CNBC Reporter Attacks Obama for Creating 'His Own Sense of a Legal System' over Oil Spill

There has been a lot of criticism hurled at President Obama over his handling of the BP oil spill. Some on the left are upset the president hasn't been more forceful with the oil giant. Those on the right generally argue Obama's leadership has been inadequate.

Rarely has the president been criticized for specific actions on this issue. But on "Closing Bell" June 16, CNBC's Matt Nesto was asked whether BP acted appropriately by agreeing to the White House's terms by cutting its dividend payments and agreeing to a $20 billion escrow account.

Nesto argued that the administration was circumventing the legal system with such acts. 

"I don't think they [BP] had a [choice]," Nesto said. "In cutting the dividend or in joining up with that fund? I mean, cutting the dividend - yeah it is smart and prudent to save cash in the face of an unknown liability, but I'm very troubled by the fact, uh, that the President has once again created his own sense of, of a legal system."

Nesto cited previous instances where Obama has acted in an unprecedented ways to back up his claim and explained Obama was operating outside the presidency's intended function.
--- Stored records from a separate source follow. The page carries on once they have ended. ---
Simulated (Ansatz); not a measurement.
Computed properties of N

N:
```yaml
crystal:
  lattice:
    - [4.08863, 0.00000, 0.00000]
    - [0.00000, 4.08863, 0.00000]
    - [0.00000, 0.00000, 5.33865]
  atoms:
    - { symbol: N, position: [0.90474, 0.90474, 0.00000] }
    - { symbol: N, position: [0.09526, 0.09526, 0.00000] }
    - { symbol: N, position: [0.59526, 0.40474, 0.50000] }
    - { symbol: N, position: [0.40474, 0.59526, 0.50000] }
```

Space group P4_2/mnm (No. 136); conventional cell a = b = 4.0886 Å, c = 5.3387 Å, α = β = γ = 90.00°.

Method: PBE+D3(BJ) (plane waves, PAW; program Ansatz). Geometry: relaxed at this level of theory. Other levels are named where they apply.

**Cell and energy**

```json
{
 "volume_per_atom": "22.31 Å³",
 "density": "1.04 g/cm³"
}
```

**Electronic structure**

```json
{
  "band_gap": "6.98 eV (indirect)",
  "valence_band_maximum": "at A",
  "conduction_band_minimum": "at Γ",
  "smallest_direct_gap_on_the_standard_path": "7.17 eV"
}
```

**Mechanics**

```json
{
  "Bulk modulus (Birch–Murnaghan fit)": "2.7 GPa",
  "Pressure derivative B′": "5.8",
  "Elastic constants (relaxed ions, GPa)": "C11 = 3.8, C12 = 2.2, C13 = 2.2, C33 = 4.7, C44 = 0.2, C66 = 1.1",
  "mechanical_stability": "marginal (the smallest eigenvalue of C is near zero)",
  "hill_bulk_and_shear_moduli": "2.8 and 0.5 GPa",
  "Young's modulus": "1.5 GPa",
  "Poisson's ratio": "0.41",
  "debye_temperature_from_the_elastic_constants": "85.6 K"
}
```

"He fired the CEO of General Motors. He circumvented the rights of bond holders in the GM situation and now he's confiscated $20 billion from a private company - wait a minute - to set up, quote, ‘a financial and legal framework' that already exists," Nesto continued. "It's not his job to create laws. It's his job to enforce laws."

Although BP's ability to stem the flow of the oil from the Deepwater Horizon well, the oil company has reacted to many of the government's public requests, including suspending their dividend

"They are doing that," Nesto said. "Why do they have to have a gun to their head? There is a thing called due process my friends. There's gonna be a lot of litigation, as there should, right?"